Sep 1, 2010

Sisters Red

Jackson Pierce, Sisters Red, 2010, Hachette Book Group.

Scarlett March lost an eye defending her sister from a werewolf (called Fenris) in the same attack that killed their grandmother. Ever since then her raison d'etre has been to hunt the Fenris in hopes of saving other girls from a worse fate. Her sister Rosie is as deadly a hunter as her older sister but longs for a life that has more purpose than tracking and killing the Fenris. The two girls, along with their neighbor Silas, a woodsman by blood, spend their days and nights slowly but steadily chipping away at their enemy. But after a relocation to Atlanta, the trio find themselves unsure whether they are the hunters or the hunted.

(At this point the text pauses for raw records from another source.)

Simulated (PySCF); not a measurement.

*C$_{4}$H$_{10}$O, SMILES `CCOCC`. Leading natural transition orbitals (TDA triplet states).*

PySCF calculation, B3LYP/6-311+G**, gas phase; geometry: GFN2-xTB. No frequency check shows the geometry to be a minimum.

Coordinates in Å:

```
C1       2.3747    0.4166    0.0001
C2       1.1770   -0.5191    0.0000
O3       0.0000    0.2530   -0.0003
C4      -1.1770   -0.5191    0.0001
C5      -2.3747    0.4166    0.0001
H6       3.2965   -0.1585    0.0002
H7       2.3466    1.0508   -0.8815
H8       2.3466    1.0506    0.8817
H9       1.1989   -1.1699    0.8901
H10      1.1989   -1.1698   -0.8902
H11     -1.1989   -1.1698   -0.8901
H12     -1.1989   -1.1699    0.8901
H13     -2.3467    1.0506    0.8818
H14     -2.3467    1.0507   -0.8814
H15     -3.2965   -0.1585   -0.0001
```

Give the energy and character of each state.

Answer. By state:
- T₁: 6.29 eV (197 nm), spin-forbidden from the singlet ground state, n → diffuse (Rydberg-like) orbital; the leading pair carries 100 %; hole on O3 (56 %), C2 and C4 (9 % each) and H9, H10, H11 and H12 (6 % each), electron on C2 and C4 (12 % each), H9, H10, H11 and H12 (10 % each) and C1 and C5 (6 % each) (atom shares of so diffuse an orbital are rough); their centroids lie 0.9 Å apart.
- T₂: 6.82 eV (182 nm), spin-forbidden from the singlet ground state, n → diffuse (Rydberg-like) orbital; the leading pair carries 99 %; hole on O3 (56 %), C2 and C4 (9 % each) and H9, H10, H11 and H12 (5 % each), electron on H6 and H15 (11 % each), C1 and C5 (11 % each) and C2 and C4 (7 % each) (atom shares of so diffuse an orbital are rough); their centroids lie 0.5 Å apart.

I'm torn on how to feel about this book. By the time I was 1/3 of the way into it, I knew where the plot was going. I don't want to give too many details because I think it's not too difficult to figure the story out, yet the way Pearce wrote it was so interesting that I continued reading, and nevertheless found myself entertained by the ending I knew was coming. Most reviews, including the ones on the back of the book, focus on the 'love story' element of this work but I felt this was hardly the most noteworthy plot thread. I was most impressed by the way Pearce believably traced the tensions that arise between Rosie and Scarlett as they navigate the challenge of growing up and becoming individuals without completely severing the bond of sisterhood. On the other hand, I had distinct problems with how the female victims of the Fenris were portrayed, as essentially bringing their deaths upon themselves by what they wore and how they acted. The sisters themselves are strong female characters but the rest of the women in the work are simply regarded as 'Dragonflies' who are potential prey for the Fenris. If the work is meant to be a metaphor for violence against women then the author succeeds to a certain degree, but the depiction and fates of the supporting female characters leaves much to be desired.